Q: Did you ask for help from Neal?
A: Neal go inside of tent with crampon. I get off his crampon, because I said, “Oh, he will cut this tent.” And I get off his crampon. And he just collapse.
Q: He’s in his tent at this point?
A: Just half of his body probably in tent, half of body outside of tent. And when I spoke with Lene, I said, “How Neal?” And she say, “Maybe some problem with Neal.” Mostly Lene, she was more talkative for this situation. Klev, I don’t know what was situation, but Lene just talked. Maybe Klev have some problem with his head. And I go inside of tent, I tried to speak with Neal Beidleman, but he was very cold, impossible for him—no possible talk with him, and I understand. He began just use oxygen inside of tent.

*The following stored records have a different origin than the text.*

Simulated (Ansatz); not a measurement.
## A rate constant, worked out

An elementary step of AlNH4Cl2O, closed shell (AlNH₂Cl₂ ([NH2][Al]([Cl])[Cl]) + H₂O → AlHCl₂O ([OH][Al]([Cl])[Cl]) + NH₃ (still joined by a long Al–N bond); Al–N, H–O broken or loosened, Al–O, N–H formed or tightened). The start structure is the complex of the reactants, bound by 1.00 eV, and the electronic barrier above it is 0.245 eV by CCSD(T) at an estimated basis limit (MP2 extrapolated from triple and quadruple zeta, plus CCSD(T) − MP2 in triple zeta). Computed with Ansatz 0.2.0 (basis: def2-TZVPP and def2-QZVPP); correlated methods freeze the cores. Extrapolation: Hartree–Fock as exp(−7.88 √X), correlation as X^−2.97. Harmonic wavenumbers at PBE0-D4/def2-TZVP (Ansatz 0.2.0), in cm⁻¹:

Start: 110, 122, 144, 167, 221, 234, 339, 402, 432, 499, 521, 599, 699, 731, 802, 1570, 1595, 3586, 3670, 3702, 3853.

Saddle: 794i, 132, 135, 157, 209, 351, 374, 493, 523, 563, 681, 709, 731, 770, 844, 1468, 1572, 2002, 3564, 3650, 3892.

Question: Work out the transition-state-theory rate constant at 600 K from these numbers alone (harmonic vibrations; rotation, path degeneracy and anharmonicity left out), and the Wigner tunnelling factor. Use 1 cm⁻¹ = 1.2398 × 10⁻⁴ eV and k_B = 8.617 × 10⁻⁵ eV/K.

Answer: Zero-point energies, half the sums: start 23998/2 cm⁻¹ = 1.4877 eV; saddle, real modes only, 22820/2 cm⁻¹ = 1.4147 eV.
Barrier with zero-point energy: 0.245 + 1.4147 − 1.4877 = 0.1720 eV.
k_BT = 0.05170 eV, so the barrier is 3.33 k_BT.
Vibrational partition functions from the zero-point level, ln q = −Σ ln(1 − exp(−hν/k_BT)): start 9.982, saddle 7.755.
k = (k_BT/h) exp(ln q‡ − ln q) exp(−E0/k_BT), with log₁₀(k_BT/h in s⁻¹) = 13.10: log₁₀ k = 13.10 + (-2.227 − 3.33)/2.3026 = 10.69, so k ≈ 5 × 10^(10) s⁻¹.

Boukreev, on going to speak with Beidleman, found him half in, half out of his tent, his crampons still on. Concerned that his crampons could rip the tent fabric and expose him to the cold winds that were at times at hurricane force, Boukreev removed Beidleman’s crampons and helped him into his tent. His condition was such that Beidleman could barely talk.
Q: And then?
A: I go again inside of my tent. Lene and Klev already in sleeping bag, and I check with her again to make sure I don’t need go up. Lene and Klev told me, “You don’t need go up. You need go just cross what is flat place.” Lene told, “You don’t need go up.” Pemba go inside and he said, “Lopsang tell you, you need go up.” Why, where, I need go up or I don’t need go up? And I am responsible about life. I understand this—before, I hoped it is okay, these people have guides, people have Sherpas, people probably have some oxygen, it is okay, just not visibility. Now this situation, people just come, maybe people get frostbitten, and just all news come very quickly for me. I get this very upset very quickly. I get this power from upset.
Q: Adrenaline?
A: Yes, that is word.
Boukreev, in his first exchange with Klev Schoening, had been told that he didn’t need to “go up” the mountain, but “across” the South Col. Given that the directions meant that the stranded climbers were considerably off the course of a normal descent, Boukreev wanted to check again what he’d heard.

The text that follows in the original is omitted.